(Bloomberg) -- Brevan Howard Asset Management is readying two funds focused on Greece, betting on a recovery in an economy shattered by almost a decade of crisis.
The hedge fund’s products, investing in property and publicly traded stocks, will be managed by Brevan Howard founding partner Trifon Natsis, the company said. The firm is already halfway to its goal of raising about $500 million for the two funds, whose investors will include Natsis and billionaire founder Alan Howard.
While Greece continues to depend on international handouts, a rally in the government’s bonds that sent 10-year yields to the lowest since before its bailout-era underscored confidence that it’s moving toward self-reliance. Natsis said he hopes to capitalize on that.
“After eight years of crisis and recession that’s hit Greece, we’re at a point where the tail risks have disappeared and the country is stabilizing at a low base,” he said. “We anticipate a material uplift in the Greek economy and asset prices."
“The likely political transition over the next 12 to 18 months will add momentum and reinforce that process," Natsis said. Greece’s economy expanded for a third straight quarter for the first time in more than a decade, the government reported on Monday.
On Tuesday, the yield on 10-year bonds fell to 4.8 percent, a level not seen since the eruption of the financial turbulence that resulted in an economic collapse and three international bailout packages. The bond rally, the biggest one-day drop in yields since July 2015, followed a 25.5 billion-euro ($30.3 billion) debt swap, as well as an agreement between the government in Athens and its creditors on Saturday.

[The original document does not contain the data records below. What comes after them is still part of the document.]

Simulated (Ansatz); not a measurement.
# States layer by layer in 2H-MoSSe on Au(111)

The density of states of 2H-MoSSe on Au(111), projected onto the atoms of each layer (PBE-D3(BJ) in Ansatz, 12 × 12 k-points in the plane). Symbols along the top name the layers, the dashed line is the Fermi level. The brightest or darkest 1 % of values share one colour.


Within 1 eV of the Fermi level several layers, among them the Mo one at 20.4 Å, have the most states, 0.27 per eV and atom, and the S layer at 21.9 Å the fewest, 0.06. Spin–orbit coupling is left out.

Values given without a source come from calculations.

“Following the recent liquidity-enhancing operations, the Greek bond market has rallied,” said Lefteris Farmakis, a macro strategist at UBS Group AG, adding that this third program review was likely to be completed faster than previous ones. He expects the bonds’ “strength to extend.”
Brevan Howard is hiring an investment team in Athens and plans to start by February, with Natsis overseeing the team from London. The stocks fund will be long biased investing in a portfolio of six to 10 equities.
The Greece venture represents Brevan Howard’s latest attempts to reverse an investor flight that has shrunk assets by about three quarters since 2013 to about $10 billion. The Jersey-based company is starting several new funds to cut its reliance on the flagship master fund, offering investors a new deal on fees. It’s even considering selling fund services to third parties.
Howard started his investment firm in 2002 with four other traders from Credit Suisse Group AG’s proprietary fixed-income trading desk. The “Brevan” part of its name comes from the initials of founding partners Jean-Philippe Blochet, Chris Rokos, James Vernon and Natsis.